I’m going to abandon my current read. Blue Remembered Earth, by Alastair Reynolds, will be added to the rather short list of books I started and then gave up on.
Actually the list of books I’ve started and given up on is probably long, but I’m not counting books I stopped reading because I was too busy or got distracted and didn’t want to dive back in halfway through, but also didn’t want to start them over.
Some books I DNF were really bad. Rarely is a book so bad that I only make it through a few pages before giving up. Yet on the other hand I’ve read quite a few books through to the end despite them being below par.

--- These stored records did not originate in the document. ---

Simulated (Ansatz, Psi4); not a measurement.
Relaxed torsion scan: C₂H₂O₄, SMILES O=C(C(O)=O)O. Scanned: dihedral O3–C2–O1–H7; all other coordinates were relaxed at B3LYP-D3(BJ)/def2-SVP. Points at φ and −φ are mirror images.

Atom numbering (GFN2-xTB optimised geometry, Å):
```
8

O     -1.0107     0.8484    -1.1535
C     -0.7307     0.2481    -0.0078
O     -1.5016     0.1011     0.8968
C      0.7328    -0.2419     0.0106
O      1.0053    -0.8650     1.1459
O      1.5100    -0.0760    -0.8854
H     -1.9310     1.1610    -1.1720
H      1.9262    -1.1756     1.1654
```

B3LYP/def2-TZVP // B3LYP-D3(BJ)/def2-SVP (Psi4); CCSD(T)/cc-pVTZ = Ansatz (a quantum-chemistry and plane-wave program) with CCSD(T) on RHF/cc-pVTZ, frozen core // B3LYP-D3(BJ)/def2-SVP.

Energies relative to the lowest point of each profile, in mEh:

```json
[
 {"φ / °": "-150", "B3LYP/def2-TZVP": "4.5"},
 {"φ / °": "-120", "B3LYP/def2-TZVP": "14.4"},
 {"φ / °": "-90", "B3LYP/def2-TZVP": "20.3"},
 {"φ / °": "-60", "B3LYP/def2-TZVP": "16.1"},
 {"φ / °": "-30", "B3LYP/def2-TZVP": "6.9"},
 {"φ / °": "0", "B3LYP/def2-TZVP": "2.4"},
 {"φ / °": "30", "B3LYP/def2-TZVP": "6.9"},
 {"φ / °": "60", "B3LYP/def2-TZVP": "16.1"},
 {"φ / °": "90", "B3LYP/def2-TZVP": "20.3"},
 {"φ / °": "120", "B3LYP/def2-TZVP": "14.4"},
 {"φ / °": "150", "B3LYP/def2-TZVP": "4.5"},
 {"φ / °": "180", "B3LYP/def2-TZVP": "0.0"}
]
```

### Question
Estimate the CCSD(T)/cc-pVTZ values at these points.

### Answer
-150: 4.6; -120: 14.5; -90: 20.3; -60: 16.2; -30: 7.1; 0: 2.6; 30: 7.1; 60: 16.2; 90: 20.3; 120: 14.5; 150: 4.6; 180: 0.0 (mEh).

Many that were much worse than Blue Remembered Earth. And ‘worse’ isn’t really the right word. BRE isn’t a bad book. So it doesn’t really deserve to be on the DNF list. But it’s the victim of what I suppose you could call a change in reading policy.
Too many books, too little time
I started reading it because I had a gap between two reads I’d scheduled for myself. I finished Stuart Turton’s The Devil and the Dark Water earlier than I expected and had a few days before the special illustrated edition of Guards! Guards! by Terry Pratchett and Paul Kidby was due to arrive.
When Guards! Guards! arrived (earlier than expected, and with a free Librarian advent calendar, too – thanks, Discworld.com!) I certainly wasn’t going to wait to start reading that. But now that I’m done, I’m not desperate to get back to Blue Remembered Earth.
Partly this is because of my TBR pile. Not only had I received some awesome book post from a friend (an early Christmas present), but also I’ve taken advantage of Amazon’s Black Friday deal on Kindle Unlimited (three months for 0.99p).
So there are lots of interesting future reads demanding my attention.
Life’s too short to waste on the wrong books. As the pressure on my time increases I’ve had to become more disciplined in how I spend it. For starters, I’ve realised it’s time to be honest about all those things I’ve got that I’m ‘going to get around to one day’.
Am I really going to read all of those books that I’ve got stacked all over the house? And is it really worth having them all there in the hope I one day get around to each and every one, when seeing them all the time is just reminding me that I haven’t read them yet?
Reading Blue Remembered Earth was actually part of the drive to start clearing my TBR pile. But what’s the point in fretting over books not read, when those books might turn out not to be worth reading in the first place?
Asking tough questions
So I’m having to be more brutal. I’ve been doing it in terms of monetary decisions for a while now. When something new and shiny comes along that catches my eye – usually a video course of some kind – and the temptation to buy rears its head, I ask myself honestly if I think I’m going to have time for it.
Where exactly will I fit it into my current routine? What will I stop doing to make room for it? Why will this purchase be different to all those other books, hobbies or video courses that I’ve bought in the past and are still left untouched?
If I can’t give a solid answer to those questions, I don’t buy. And now I’m doing a similar thing for my time, which is a much more valuable and finite resource.
So, when I asked myself honestly why I wanted to finish Blue Remembered Earth, I realised it was mainly because I was halfway through and I wanted that effort to count towards my 2020 reading goal.
But that’s not really a good enough reason to carry on, especially given all the other books I could be racing through because they’re really good, not slogging through because, while the premise is interesting, it just isn’t gripping me.
Moving toward a Will Be Read pile
This is an approach I’m going to have to take more in the future if I ever hope of getting in top of my TBR pile and making the best use of my time.
So, while Blue Remembered Earth is not a bad read so far, it has the dubious honour of being the first book to be discarded for no other reason than the fact I can no longer afford for ‘not bad’ to be a standard by which I decide whether or not something is worth my time.